Dissapointed - Rated 
I read this book after seeing so many great reviews for it. I can't see how everyone else was reading the same book though! The plot is incredibly slow, and completely unbelievable. The 'killer' was obvious and I had worked it out by chapter 3. On the positive side,R.J Ellorys writing style is unique and beautifully descriptive. I would love to read another book by him, but one with a better plot!
Conflicting ideas - Rated 
The book started really well, 150 pages of real pleasure at such good writing and character depiction, thought it would turn out to be one of the best books I had ever read...and then... 100 pages or so of repetitions, clichés, bad dialogue; I was amazed! How was it possible that a writer who had so eloquently written about Joseph, who had drawn a masterpiece of a mother and an incredibly good portrait of a young charismatic schoolteacher, a very credible story of prejudices in a small community... how could such a writer let his book down by blabbing on for 100 totally uncalled for pages and boring his reader nearly to death? I still can't understand it. Another thing made me uneasy. The book is about the impact the violent and unsolved murders of some young girls had on a child. By the end of the book we are asked to believe that the killer murdered more than 30 girls over a period of several years without police forces having any clue as to his identity.I know they didn't have SOCOs or scientific policing in the 40's but still...I find it too hard to believe and this also spoils the book for me.
So, to sum up, a splendid beginning that doesn't hold on to its promise...and it is such a shame!
Reader's block - Rated 
Only rarely have I read a book which stops me in my tracks. Generally I read 3-4 books a week, often all at once. Since I finished A Quiet Belief In Angels by R J Ellory I have had to pause.
This happened to me first after I read Hardy's Jude the Obscure, about 40 years ago.
The plot of AQBIA at first seems driven by crimes committed by a serial killer of young, defenceless girls. The narrator and protagonist, who we first meet aged 12, is Joseph Calvin Vaughan. He is shadowed by a sense of failure to affect events outside his control; his father's untimely death, his mother's fugue into madness, and his failure to prevent the deaths of local children at the hands of a brutal killer.
The destruction of innocence is at the heart of this story and also how children are can be let down so badly by those they trust.

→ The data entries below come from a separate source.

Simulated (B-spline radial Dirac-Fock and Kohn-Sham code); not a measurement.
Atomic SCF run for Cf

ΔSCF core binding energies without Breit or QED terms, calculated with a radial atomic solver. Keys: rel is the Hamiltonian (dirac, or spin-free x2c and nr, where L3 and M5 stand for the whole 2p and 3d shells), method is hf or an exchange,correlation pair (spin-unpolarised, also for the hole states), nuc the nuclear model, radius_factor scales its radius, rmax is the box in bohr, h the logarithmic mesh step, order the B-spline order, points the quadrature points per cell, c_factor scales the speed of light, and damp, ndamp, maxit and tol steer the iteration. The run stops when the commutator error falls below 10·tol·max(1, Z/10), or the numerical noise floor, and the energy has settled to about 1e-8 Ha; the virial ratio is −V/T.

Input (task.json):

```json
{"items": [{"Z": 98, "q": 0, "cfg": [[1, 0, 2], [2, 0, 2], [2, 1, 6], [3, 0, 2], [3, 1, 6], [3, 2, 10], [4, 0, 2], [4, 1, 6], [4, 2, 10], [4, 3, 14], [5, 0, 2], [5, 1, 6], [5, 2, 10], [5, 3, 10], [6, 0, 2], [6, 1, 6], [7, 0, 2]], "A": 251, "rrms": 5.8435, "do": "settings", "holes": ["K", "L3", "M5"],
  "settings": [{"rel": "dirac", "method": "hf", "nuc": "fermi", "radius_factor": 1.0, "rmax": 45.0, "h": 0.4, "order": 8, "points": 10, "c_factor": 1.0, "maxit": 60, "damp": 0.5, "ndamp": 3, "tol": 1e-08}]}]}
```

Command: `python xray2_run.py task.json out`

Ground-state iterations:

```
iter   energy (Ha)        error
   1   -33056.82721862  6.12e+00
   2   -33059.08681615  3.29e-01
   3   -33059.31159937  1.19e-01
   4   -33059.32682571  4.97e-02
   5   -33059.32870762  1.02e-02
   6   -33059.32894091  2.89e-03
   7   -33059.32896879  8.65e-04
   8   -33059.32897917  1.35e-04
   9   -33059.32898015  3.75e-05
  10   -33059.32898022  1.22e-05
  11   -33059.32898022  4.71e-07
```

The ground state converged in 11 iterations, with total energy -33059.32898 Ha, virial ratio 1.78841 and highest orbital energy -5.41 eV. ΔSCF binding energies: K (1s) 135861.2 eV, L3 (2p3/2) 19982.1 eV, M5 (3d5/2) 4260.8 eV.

A Quiet Belief in Angels - Rated 
Gripping! A most compelling read. I was hooked from the first chapter and found Ellory's vocabulary and lack of format an absolute breath of fresh air. This is original and breathtaking - quite literally, his description in some scenes made me have to put the book down and take some air. This tale is definately one that forced me to look at issues that I would not think twice about - quite literally not something I ever thought about. I cried several times throughout the book. Ellory has made me look deep into the soul of another person and made me feel compassion for my fellow man. This was definately unexpected from a book of this type. I am most impressed. When's the next one out?
boring!!! - Rated 
I wasted 2 days of my life reading this ridiculous book. The characters were unrealistic and towards the end I was wishing that the murderer would kill Joseph off just to put him, but mainly me out of our misery. His life was filled with so many horrific events that it was almost a spoof book and would have been better titled Carry on Murdering!